Life in rural Cambodia is hard, especially for small farmers. Each year, they struggle to get a decent yield to provide for their families. This is why the Centre for Research on Optimal Agricultural Practices (CROAP), a demonstration farm located a few kilometres from Pursat City, is introducing to farmers in the village of Keov Mony in Pursat a promising new method of rice farming. The method, which is called System of Rice Intensification or SRI for short, enabled the three farmers in the pilot group to improve their annual yield from 1 to 1.5 tonnes per hectare to between four and seven tonnes per hectare last year.
The CROAP project is a ministry of the Apostolic Prefecture of Battambang, whose Apostolic Prefect is Msgr Enrique (Kike) Figaredo SJ, and Jesuit Service Cambodia.

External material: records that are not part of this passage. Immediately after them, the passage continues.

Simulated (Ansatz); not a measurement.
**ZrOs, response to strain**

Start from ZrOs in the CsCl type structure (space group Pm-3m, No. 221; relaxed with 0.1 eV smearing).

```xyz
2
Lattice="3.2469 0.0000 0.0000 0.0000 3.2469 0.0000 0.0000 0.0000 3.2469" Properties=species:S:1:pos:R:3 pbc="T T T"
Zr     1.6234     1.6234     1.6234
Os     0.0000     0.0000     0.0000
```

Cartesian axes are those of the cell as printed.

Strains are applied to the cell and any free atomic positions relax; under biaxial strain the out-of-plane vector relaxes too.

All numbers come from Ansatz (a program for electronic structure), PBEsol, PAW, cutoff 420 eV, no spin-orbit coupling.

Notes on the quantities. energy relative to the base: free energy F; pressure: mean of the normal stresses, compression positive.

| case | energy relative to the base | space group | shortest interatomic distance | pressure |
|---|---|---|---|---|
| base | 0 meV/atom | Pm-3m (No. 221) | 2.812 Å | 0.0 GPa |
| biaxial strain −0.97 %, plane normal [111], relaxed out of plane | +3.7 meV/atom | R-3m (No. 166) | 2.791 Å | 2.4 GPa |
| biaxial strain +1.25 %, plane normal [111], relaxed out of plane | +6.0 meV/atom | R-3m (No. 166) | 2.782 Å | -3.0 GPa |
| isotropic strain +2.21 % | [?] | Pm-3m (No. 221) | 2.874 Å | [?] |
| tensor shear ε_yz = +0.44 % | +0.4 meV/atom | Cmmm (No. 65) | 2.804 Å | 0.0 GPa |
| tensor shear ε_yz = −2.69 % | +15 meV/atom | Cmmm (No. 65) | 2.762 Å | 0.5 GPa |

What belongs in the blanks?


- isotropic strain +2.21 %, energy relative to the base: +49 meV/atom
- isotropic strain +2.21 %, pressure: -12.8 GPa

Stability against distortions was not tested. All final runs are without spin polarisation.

“The results of SRI gave a lot of hope to the farmers,” said Br Noel Oliver SJ, CROAP Project Manager, “Now more farmers are asking to learn how to use SRI to improve their skills in agriculture.”
Farmers in Cambodia face many problems. A number of farmers take loans from micro-finance organisations to buy seeds, fertilisers and pesticides. They have to pay monthly interest rates of over three percent but are forced to sell their produce at a low price.
“In the past, a number of farmers lost their lands as they could not repay their loans. We want to make things easier for our small farmers in order to protect them and their farms. For that we have been doing some thinking and some dreaming,“ said Br Oliver.
A meeting was organised on February 24 for the farmers who had had success with the SRI method to share their knowledge and experience with other farmers. One of the participants was Chim Siem, the daughter of an elderly couple who are one of the three farmers who adopted SRI in 2016.
Seeing her potential, Chim Siem was asked to be the youth leader of young women and learn to teach literacy to the older women. She took the job and was being remunerated for it but, sadly, she has decided to go to Thailand with her older sister to look for work. Many young people see no hope for the future in their villages and go to towns or abroad (mainly Thailand) in search of work.
“We want these young women to improve their skills and income earning potential locally so that they do not have to leave their families and homes to find work,“ said Br Oliver who shared that a training programme in cooking is already being planned. One of the initiatives is the Women’s Employment Fund that is meant to help farmers employ women to do transplantation in their fields. The farmer will repay this amount to the Fund at harvest time.
CROAP has also set up a fund for the Women’s Group to provide loans for income generating projects. Vanny, the leader of the Women’s Group, is facilitating loans for families to procure Cambodian hens and cockerels. The families have a year to repay the loan.
Other projects in the pipeline include setting up funds for the Young Men‘s and Young Women‘s Groups that CROAP is forming. The team is also hoping to set up a shop on the main road to sell organic vegetables and rice grown by the farmers.
They know that there will be problems such as water shortage in the dry season and lack of sanitation facilities. But Brother Noel says the team remains hopeful and grateful to those who have helped CROAP plan and dream for the small farmers in Cambodia.
Main photo: Vanny, one of the first three farmers to adopt the SRI method of rice cultivation, standing next to her field just before the harvest.